Course Background and the Role of Immersive Technologies
Virtual Santa Clara was collaboratively designed and taught by faculty in English and Anthropology in Spring 2019. The faculty members came together to teach this course after each having taught similar courses in their own departments. Amy had taught archival research and writing courses exploring the gendered and racialized histories of Santa Clara University, but was increasingly dissatisfied by the limited conception of campus stakeholders and histories communicated by that course design, and vexed by her inability to effectively account for Native histories and experiences in teaching it. Meanwhile, Lee had taught a course called Virtual Santa Clara from solely within Anthropology, but was interested in putting rhetorical perspectives and a more explicit attention to student writing development in service of historical content knowledge. Drawing on work by public memory scholars in both writing studies and heritage studies, the instructors hoped this new course would push students to consider the ways their own writing could contribute to the public memory work of the campus and enhance recognition of Native history and culture of that space.

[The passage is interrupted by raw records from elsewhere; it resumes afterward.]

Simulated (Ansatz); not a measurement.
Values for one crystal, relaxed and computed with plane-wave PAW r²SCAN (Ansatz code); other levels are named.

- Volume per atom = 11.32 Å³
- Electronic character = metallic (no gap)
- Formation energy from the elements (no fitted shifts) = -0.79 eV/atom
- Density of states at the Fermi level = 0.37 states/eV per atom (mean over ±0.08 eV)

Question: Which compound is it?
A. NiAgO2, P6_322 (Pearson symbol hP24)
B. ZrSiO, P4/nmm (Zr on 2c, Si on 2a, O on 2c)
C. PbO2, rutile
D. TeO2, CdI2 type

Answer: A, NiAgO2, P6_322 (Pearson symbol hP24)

As described in the syllabus, this new course explored what we called the “difficult history” of Mission Santa Clara, with a particular emphasis on archival and archaeological materials associated with the Indigenous people, particularly the Ohlone, whose lands and livelihoods were upended by Euro-American colonialism. Despite an ongoing lack of federal tribal recognition, the Ohlone trace their connection to this land, which they call Thamien, across millennia. During the colonial period, Franciscan missionaries working for the Spanish Crown sought to convert local Ohlone people not just to Catholicism but also to European lifeways. Labor was a cornerstone of the missionary project, and it was Ohlone people who built the original structures that comprised Mission Santa Clara on what is today our campus. The mission’s baptismal records hold the names of more than 11,000 individuals, the vast majority of whom were from Ohlone communities or other neighboring tribes. Despite the severe constraints of colonialism, these people outlasted the mission system and today comprise several interrelated tribal communities in the San Francisco Bay area (Leventhal et al. 1994; Panich 2020).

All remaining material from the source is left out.